Image Description: A cartoon image of roasted meat on a red and orange background with the words: “Sunday Roast: Featuring the Stories that didn’t quite leave the newsroom”.

Hear ye, hear ye – the Roast returns for yet another Sunday. Are you sick of Hilary Term yet? Never fear, because roving reporter Rordon Gamsay certainly isn’t. Here he is with another serving of piping hot scoops that he found the time to collect in-between tugging Timothée’s purple coat tails and being exposed by Ch**well as a Law Soc hack.



Second year English students faced threats from their faculty this week, when they attempted to argue that daily Wordle games were ‘a necessary and important component of our degree’.

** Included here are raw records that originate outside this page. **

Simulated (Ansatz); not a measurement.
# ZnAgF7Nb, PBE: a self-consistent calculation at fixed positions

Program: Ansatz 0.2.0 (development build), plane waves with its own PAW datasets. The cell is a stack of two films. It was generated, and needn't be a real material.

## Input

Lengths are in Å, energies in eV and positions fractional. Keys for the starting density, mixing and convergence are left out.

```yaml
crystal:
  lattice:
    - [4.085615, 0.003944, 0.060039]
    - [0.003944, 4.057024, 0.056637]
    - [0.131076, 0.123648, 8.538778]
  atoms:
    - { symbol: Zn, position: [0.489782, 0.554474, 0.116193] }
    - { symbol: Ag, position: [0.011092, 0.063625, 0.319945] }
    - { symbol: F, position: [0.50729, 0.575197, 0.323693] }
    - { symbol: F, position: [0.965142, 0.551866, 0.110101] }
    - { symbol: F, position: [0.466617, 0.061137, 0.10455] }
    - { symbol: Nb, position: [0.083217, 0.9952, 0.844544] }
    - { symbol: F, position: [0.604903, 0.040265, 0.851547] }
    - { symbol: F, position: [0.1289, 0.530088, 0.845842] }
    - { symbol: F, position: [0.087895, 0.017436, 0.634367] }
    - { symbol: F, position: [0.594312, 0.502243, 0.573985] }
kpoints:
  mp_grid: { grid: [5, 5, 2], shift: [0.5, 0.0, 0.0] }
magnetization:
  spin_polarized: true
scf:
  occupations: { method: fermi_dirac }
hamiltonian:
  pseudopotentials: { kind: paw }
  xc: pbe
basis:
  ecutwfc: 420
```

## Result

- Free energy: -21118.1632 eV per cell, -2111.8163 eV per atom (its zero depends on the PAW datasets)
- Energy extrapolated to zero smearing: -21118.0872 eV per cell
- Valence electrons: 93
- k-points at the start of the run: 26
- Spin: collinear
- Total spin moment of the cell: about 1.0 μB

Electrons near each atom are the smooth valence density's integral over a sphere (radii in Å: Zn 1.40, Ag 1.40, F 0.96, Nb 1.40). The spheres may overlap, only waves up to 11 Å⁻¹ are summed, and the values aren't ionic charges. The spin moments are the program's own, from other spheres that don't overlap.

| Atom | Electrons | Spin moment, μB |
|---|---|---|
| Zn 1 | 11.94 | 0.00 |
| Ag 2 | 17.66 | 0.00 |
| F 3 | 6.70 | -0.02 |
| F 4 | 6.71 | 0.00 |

The tribunal came after it was unearthed that 67% of students working in the Old Bodleian library at any given time were procrastinating by means of the popular online brain teaser Wordle. Of this percentage, more than 40% did an English or English and Joint Honours degree, leading to the faculty launching an investigation into this shocking amount of time wasting.

“Guessing a new five-letter word every day is not necessary to understanding the deeper complexities of Chaucer,” stated the faculty’s head, Poncy Pattrotington. 

One English student interviewed by Gamsay had this to say in response: “I don’t get the fuss. It’s not procrastination if you’re in the library. I can sit in the Rad Cam for two hours and do nothing but Wordles and TikTok scrolling instead of my essay and feel like it was a job well done.”

Gamsay will continue to offer up-to-the-minute developments on this story for as long as Wordle continues to be relevant.



This week a storm battered Oxford, resulting in chaos and confusion across the city. Streets were closed off, tutorials diverted, and injuries suffered as the student population attempted to weather the chaos. 

The phenomenon had previously been mocked for its silly name, but this week many who had laughed learned to take it seriously.

“It’s been a threat to life, and my degree,” one Hertford student complained. “I never would have guessed Timothée Chalamet would have caused such havoc. But then I am the fool for underestimating the power of a man with a bike seat-shaped head and a French name.”

The arrival of another meteorological event, name of ‘Hugh Grant’, exacerbated the tumult experienced in the city centre this week. 

“He can blow me away any time,” one dreamy fan told Gamsay, before nearly getting hit in the face by a stray plastic bag swept off the streets by Storm Eunice [Oh, yeah, that happened too. – Dep. Ed.]



Ah, 5th Week. The subject of many an Oxfess, the explanation behind many a welfare walk – it’s rough. The curse of the Blues has plagued every single student for as long as Rordon Gamsay can remember, yet the precise cause of such regularly-timed termly melancholy has never actually been discovered.

A few days ago, Gamsay began an investigation into just why 5th Week proves so difficult. One interviewee said, “I can’t lie. I get depressed within two weeks of Oxford night life. 5th Week would be impressive. I got back after the Vac and went to one Bridge Thursday; it totally wrecked my serotonin levels. I feel like I’ve been on a comedown since, and I never even got a high”.

This sentiment was echoed by Melissa, a fresher at St Hugh’s: “I’m not sure what this 5th Week theory is. As far as I see it, I’m getting just as much work as usual and still haven’t identified myself in a single Oxlove”.

Puzzled, Rordon decided to direct his questioning to higher authorities – the Vice-Chancellor Louise Richardson. “Well, Rordon,” she admitted. “I knew this question would come eventually. For years, tutors and staff have cultivated the myth of 5th Week blues in order to distract students from a subtle increase in workload. Essentially, we placebo students into thinking that depression in 5th Week is natural, when it’s actually totally our doing. We have no desire to stop. But we suggest that students remember to get some sleep, stay hydrated and hand their work in on time!”


Please note: Sunday Roast is satirical and should not be taken as defamatory.